Generating alerts from logs
Types of alert policies
You can create the following types of alert policies:
Static Thresholds: When you are aware of the conditions for which you want to be alerted and you also know where these conditions will occur, use static thresholds. For example, while analyzing logs, you come across a status 401 (authentication failure) for which you want to be notified. Let's say you notice that the status is reported multiple times in a short time period. You want to be notified if it occurs again. So, you create alert policies that generate events when the conditions configured in the policies occur in the logs. Here are a few more examples:
Examples
- An exception in the applicationserver log
- Error log level in the database log
- Unexpected token in the application log
Anomaly Detection: Logs contain anomalies that represent potential system faults, which makes the logs critical to debugging application performance and errors. BMC Helix Log Analytics provides automated analysis with machine learning (ML)-based anomaly detection of abnormal or rare log patterns (or anomalies) that indicate any deviation from the normal behavior. This analysis helps you find concerns proactively before they become a problem and help troubleshoot errors when they arise.
When you want to be alerted if an anomalous log record is generated in a certain type of log like database logs. For example, you want to be alerted if an anomalous log message is generated in the Kubernetes microservice logs. Here are a few more examples:Examples
- An anomaly in a specific service in a Kubernetes environment
- An anomaly in a specific service of Amazon Web Services
- An anomaly in Windows event for a particular host or VM
Alert policy details
You can create an alert policy with static thresholds. When you are aware of the conditions for which you want to be alerted and you also know where these conditions will occur, use static thresholds. For example, w hile analyzing logs, you come across a status 401 (authentication failure) for which you want to be notified. Let's say you notice that the status is reported multiple times in a short time period. You want to be notified if it occurs again. So, you create alert policies that generate events when the conditions configured in the policies occur in the logs. Here are a few more examples:
Examples
- An exception in the applicationserver log
- Error log level in the database log
- Unexpected token in the application log
An alert policy consists of the following details:
- Name, description, and precedence.
Policy selection criteria or the conditions that generate an event. Configure the policy selection criteria based on the fields available in the logs. The operators that you can use are Equals, Not Equal to, and Contains. Combine these conditions with the AND and OR logical operators. Optionally, group these conditions on a particular field, such as when status Equals 401 for a particular host. In this case, you group the condition on the host field. Next, define the time period for these conditions to be true. As an example, generate an event if the status Equals 401 for 5 times (minimum) in the past 10 minutes.

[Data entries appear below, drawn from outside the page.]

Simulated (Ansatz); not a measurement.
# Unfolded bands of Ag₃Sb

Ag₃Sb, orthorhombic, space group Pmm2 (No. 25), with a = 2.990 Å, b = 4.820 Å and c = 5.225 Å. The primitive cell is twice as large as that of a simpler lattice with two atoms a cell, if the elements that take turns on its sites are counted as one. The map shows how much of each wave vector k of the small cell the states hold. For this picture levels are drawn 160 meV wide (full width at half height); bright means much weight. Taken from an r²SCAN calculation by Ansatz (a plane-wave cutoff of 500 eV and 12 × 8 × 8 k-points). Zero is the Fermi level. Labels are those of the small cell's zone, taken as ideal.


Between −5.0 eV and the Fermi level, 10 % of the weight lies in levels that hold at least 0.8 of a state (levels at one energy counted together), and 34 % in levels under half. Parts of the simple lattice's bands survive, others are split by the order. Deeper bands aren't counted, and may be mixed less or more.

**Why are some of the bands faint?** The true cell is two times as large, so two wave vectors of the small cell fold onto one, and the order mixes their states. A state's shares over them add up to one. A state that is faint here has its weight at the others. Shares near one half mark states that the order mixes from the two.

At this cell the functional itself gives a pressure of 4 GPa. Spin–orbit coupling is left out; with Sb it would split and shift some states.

- Host name, which can be either a static value that you type or a field in the logs that you select. If you select a log field, ensure that you select the same log field in the Group by field.
Additional Details are the values from the logs that are added to the fields of the generated event. These values can be either static values that you type or a field in the logs that you select. The additional details that you can add to the event are described as slots on this page: Log Alert event class. Fields of type Enum accept only preconfigured values. If you enter a value that is not preconfigured, the default value is added to the slot in the event.
To add custom fields to an event, see Event management endpoints in the REST API..
To create an alert policy
The following video (2:34) illustrates the steps to create an alert policy for static thresholds.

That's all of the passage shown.